The reviews I'm reading by libertarians (and I think this is the third or fourth I've read on Reason), seem to be telling us more about the people watching the series and their feelings about the Cold War than it does about the piece itself or the intentions of the director. The piece itself is about an American orphaned individual's transformation into a committed communist--playing a supremely Russian game by finally surrendering to the superiority of the communist system. For goodness' sake, let's stop pretending it says whatever we want it to say--just because it's so well written, so well directed, so well acted, and so well edited.

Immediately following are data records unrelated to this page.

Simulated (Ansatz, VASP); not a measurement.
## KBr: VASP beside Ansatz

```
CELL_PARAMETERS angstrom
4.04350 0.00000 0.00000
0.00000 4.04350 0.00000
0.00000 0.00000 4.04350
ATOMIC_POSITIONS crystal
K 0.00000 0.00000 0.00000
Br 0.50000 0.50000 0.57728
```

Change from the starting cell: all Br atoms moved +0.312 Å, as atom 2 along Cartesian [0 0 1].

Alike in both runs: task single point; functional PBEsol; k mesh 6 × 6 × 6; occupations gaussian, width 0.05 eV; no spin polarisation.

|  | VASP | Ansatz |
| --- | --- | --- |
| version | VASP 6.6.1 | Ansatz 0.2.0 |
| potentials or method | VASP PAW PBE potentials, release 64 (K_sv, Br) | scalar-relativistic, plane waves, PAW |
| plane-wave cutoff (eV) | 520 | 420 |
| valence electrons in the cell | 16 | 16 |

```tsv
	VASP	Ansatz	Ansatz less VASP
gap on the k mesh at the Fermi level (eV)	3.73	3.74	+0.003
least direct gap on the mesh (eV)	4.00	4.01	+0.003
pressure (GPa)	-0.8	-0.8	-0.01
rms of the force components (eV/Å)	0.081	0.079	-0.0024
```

I'm dying to see somebody finally attack this piece and hit it where it really hurts. Let's start with the reason why they had to invent an historical fiction in order to make this series. Surely it has something to do with the fact that when the western chess players went up against the Russian heavyweights during the Cold War, Bobby Fischer won. He didn't win because he colluded with other Americans--although the Russian did collude. The World Chess Federation changed their tournaments from round-robin to elimination matches, specifically, in response to the collusion of Soviet player against Fischer.
https://en.wikipedia.org/wiki/World_Chess_Championship_1963#Response_to_allegations
And let's talk about other disciplines dominated by the communists and how some of the best individuals defected from the communist, collectivist system as soon as they could--from Nureyev in the 1960s and Baryshnikov in the 1970s to Nadia Nadia Comaneci in the 1980s. If the greatest achievements of the greatest individuals only comes from the collective efforts of the proletariat, why did so many amazing individual achievers flee the communist system for the capitalist and individualist West?
Have we talked about the American defeating the Russians in hockey in the 1980 Olympics? The reason the international bodies didn't want professional athletes playing in the Olympics, back then, was because American professional athletes--playing for their own selfish reasons--were so good, the Americans would have dominated everything, and when they started letting professional basketball players play in the Olympics, the Dream Team absolutely annihilated the competition. The reason Americans like Sean White destroy at the Olympics is because American capitalism both enables a tremendous amount of leisure activity among a larger group of people, and the rewards for individual success are so dramatic.
Well that's one way to view it, but I guess you find what you are looking for.
I didn't see a glorification of the communist system in the show, I saw a Soviet state grooming top players from an early age and rewarding them with status and perks, as long as they kept winning.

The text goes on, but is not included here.